Re: Deep Impact Kicks Off Fourth of July with Deep Space Fireworks
- From: spinoza1111@xxxxxxxxx
- Date: 12 Jul 2005 01:05:43 -0700
Eric Chomko wrote:
> spinoza1111@xxxxxxxxx wrote:
>
>
> : Eric Chomko wrote:
> : > spinoza1111@xxxxxxxxx wrote:
> [...]
> : > : > : The impact was of larger scale and I find it hard to believe that a
> : > : > : noninvasive method could not get equal data.
> : > : >
> : > : > Okay, how?
> : >
> : > : Come on. Astronomy has long known about such methods including infrared
> : > : spectroscopy.
> : >
> : > Then why do geologists still smash open rocks to see what's inside to this
> : > day?
>
> : Of course, they do so, almost always without harming anything, to get
> : information, and of course, there's nothing wrong with this, because we
> : KNOW the effects. We stopped killing large animals for sport when the
> : denuding of the American West proved to be an aesthetic and physical
> : disaster for people. Whereas smashing rocks is for the most part known
> : not to cause harm.
>
> : But no responsible geologist, any more, will smash apart even a small
> : mountain. Mt. Rushmore would not be carved today, and this is a Good
> : Thing.
>
> : Sure, Michelangelo was improving upon a block of Carrera marble, ripped
> : out of the earth by stonemasons. But you can't ethically "scale up" to
> : give a new Michelango license to destroy or damage a unique object
> : which has been unchanged since the dawn of the solar system for purely
> : artistic or scientific reasons, for the same reason you would not allow
> : him to carve a statue from an entire mountain.
>
> What is so wrong with carving a mountain like Mt. Rushmore? I can
> understand why we leave things in the national parks alone (i.e. no I
> don't think someone should carve something in Half Dome in Yosemite or
> Zoraster Temple in the Grand Canyon, but a scuplture on some foothills,
> what's wrong with that?
It disfigures the view. Christo's installations are temporary and thus
to me the only just form of environmental art.

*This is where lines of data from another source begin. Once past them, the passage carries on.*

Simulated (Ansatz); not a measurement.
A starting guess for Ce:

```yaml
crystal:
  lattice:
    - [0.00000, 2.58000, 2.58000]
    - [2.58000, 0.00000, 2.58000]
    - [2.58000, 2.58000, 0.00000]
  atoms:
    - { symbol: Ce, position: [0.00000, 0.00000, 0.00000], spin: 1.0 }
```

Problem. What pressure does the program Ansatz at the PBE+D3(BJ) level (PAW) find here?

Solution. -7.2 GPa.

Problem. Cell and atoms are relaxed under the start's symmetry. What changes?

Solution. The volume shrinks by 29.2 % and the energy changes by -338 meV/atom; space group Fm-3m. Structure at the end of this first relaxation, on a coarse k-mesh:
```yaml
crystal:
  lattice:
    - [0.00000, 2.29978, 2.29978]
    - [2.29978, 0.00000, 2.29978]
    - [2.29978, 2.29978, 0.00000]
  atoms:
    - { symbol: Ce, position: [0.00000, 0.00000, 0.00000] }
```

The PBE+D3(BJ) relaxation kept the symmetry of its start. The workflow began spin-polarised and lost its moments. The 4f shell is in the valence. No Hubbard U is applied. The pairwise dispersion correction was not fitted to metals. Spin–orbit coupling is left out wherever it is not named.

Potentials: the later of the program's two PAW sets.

Furthermore, wtf is Teddy Roosevelt doing on Mt. Rushmore? Guy
authorized butchery in the Phillipines and Nicaragua.
It's like that old ceremony in the west, "let da fire fall", where to
enhance the view, some clueless cowboys would dump burning garbage in a
canyon.
Altering or removing mountains changes DRAINAGE patterns in a large
area all downstream from the mountain with unpredictable effects. To do
so as the Chinese do, to survive, is just: but art should be in
galleries, or a temporary installation.
And the fact that my CONCLUSIONS track fashionable opinion at some
***-tail party in Manhattan with a lot of cute girls, who would
appreciate Christo but laugh at Mt. Rushmore or "let da fire fall", who
would allow the Chinese to strip mountains for fuel but not American
coal companies, means simply that quite a lot of liberalism, quite a
ton of bien-pensance, and a whacking great lot of Political Correctness
is not some fashionable shopping list.
It can be argued for rationally. Plus I gets to impress cute girls, of
course.
>
> : > : > I think you're overreacting here. The probablity that we caused Tempel 1
> : > : > to become a potential threat to the earth is about the same as that we
> : > : > caused it to veer away, thus avoiding a potential threat.
> : >
> : > : Even if the probability is vanishingly small, we set a precedent of
> : > : damaging an object that has been unchanged since the formation of the
> : > : Solar system.
> : >
> : > Unchanged?! No way! Every single orbit erodes some of the surface area.
> : > What we did was break off a few pieces to see under the surface in a
> : > manner that nature could not do for us. Sorry, but to make an omlette you
> : > must break some eggs.
>
> : Interesting; a Leninist justification for slaughtering the Whites and
> : the Kulaks. End justifies the means thinking ok for capitalists, not
> : for Reds? I don't think so.
>
> What the hell does politics have to do with this? We are talking science
> here!! Lenin thought he'd buy a rope from us as well. Never happened!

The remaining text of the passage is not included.